Improve Query Performance by Using the Teradata CLOB Datatype for Storing Longer Texts

Roland Wenzlofsky

April 23, 2023

minutes reading time

Longer texts, such as descriptions of other columns, are stored in VARCHAR() columns. The maximum character capacity for storage is 64000 for the LATIN character set and 32000 for the UNICODE character set. When considering the impact of longer texts on query performance, it is important to note that the number of rows per data block decreases with longer text inputs, resulting in more IO-intensive full table scans.

The Teradata CLOB Datatype

CLOBs are a superior option for storing long strings as they are stored in a distinct sub-table. By separating CLOBs from the main table, queries accessing the table with a full table scan can be significantly enhanced. This is because Teradata reads fewer data blocks when the CLOB column is not selected, resulting in fewer IOs.

Below is an example table with detailed descriptions in each row’s “Desc” column.

CREATE TABLE Varchar_Table
(
ID INTEGER NOT NULL,
COl1 CHAR(01),
Desc VARCHAR(30000)
) PRIMARY INDEX (ID);

The absence of a secondary index requires copying all data blocks from the disk to the FSG cache, regardless of our interest in only the “ID” column content. Given that all rows contain extensive textual information in the “Desc” column, this results in a substantial amount of IOs.

SELECT ID FROM Varchar_Table WHERE COl1 = 'X' ;

Changing the data type to CLOB from VARCHAR() can significantly reduce resource consumption by allowing more rows to be stored per data block and requiring less disk transfer.

CREATE TABLE CLOB_Table
(
ID INTEGER NOT NULL,
COl1 CHAR(01),
Desc CHARACTER LARGE OBJECT
) PRIMARY INDEX (ID);

SELECT ID FROM Varchar_Table WHERE COl1 = 'X'; -- fewer blocks have to be moved from disk to FSG cache

Selecting a CLOB column does not confer any performance advantage. Instead, the base table and the sub-table containing the CLOB data must be read.
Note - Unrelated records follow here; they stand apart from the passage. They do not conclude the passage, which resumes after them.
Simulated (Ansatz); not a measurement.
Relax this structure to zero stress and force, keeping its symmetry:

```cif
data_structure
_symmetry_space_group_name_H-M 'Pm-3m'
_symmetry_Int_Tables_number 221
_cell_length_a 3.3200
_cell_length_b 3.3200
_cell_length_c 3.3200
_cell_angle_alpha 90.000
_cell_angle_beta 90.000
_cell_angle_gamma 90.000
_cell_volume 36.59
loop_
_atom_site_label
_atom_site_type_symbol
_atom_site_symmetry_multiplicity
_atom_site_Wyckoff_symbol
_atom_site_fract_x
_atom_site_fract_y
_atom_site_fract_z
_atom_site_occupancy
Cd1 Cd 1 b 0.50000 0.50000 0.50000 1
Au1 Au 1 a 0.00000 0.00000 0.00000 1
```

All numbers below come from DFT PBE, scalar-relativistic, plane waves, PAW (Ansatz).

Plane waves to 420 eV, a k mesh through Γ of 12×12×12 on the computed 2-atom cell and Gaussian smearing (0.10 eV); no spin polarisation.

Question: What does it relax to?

SELECT ID,Desc FROM Varchar_Table WHERE COl1 = 'X' ;

Take a brief survey and receive the book for free Get instant access

Share0

Tweet0

Share0

Roland Wenzlofsky

Roland Wenzlofsky is an experienced freelance Teradata Consultant & Performance Trainer. Born in Austria's capital Vienna, he is building and tuning some of the largest Teradata Data Warehouses in the European financial and telecommunication sectors for more than 20 years. He has played all the roles of developer, designer, business analyst, and project manager. Therefore, he knows like no other the problems and obstacles that make many data warehouse projects fail and all the tricks and tips that will help you succeed.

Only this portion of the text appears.